Incorrect. The person who opened a letter that contained powder (two such letters over weeks were delivered) could not identify the powder...and neither letter left an anthrax trail of spores in the waste baskets, garbage bags, refuse bins, or garbage trucks that serviced the AMI building which means that no anthrax letter was ever thrown away.
Stephanie Dailey SAW the letter. After opening it, she threw it into a waste basket next to her desk.
Stephanie wasn't a scientist, and her desk wasn't a laboratory where she could examine and verify that the powder was anthrax, but all the FACTS say it was anthrax. She tested positive for exposure to anthrax.
There WAS a trail of anthrax supporting what she saw. The area around her desk was the most contaminated area in the building.
People walking past Stephanie's desk helped spread it all over the building. But, the main concentration was around her desk. Trails were left everywhere.
There were no such trails leading away from the landlord's husband's desk.
Your belief is disproved by the evidence. You only have a belief, and you rationalize everything to make it fit your belief.

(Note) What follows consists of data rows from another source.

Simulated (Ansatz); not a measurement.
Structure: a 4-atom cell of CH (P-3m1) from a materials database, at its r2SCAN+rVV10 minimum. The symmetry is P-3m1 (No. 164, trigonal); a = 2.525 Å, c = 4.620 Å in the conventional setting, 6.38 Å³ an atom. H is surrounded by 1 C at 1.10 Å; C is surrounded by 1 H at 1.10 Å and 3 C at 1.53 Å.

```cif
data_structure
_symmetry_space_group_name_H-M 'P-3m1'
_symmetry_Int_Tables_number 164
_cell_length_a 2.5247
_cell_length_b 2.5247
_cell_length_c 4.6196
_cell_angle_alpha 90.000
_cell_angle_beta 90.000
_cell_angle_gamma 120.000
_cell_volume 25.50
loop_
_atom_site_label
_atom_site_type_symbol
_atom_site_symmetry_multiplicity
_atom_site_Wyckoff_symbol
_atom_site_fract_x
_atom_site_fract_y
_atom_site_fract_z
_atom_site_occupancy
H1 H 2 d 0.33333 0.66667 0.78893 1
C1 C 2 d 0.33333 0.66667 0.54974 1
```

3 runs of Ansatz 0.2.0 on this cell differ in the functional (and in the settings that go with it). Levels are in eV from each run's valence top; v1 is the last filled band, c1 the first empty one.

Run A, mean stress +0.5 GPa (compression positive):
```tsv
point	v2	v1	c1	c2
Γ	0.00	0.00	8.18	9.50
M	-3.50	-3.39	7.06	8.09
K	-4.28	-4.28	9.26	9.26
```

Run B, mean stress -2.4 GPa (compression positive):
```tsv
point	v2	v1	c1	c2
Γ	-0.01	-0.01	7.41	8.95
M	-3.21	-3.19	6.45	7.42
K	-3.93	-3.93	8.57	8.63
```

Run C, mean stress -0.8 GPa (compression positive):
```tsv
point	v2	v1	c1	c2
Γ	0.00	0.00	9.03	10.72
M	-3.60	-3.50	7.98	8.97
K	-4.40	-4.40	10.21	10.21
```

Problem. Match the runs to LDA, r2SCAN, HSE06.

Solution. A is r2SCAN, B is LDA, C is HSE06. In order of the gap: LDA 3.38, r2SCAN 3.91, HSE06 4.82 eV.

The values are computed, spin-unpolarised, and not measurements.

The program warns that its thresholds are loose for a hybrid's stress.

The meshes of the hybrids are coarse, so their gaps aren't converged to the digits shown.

Incorrect. She saw lots of letters, just no anthrax letter because there was no anthrax letter sent to AMI. For example, there was no anthrax contamination of her trash can, no anthrax contamination of garbage bags, and no anthrax contaminiation of the garbage trucks that serviced AMI.
The lack of refuse-contamination is a fact. The fact means that an anthrax letter was never thrown away. Since no anthrax letter was ever found at AMI, another fact, the combination of those two facts means that no anthrax letter was ever sent to AMI.
The combination of those 3 facts above means that AMI was contaminated via a non-postal method.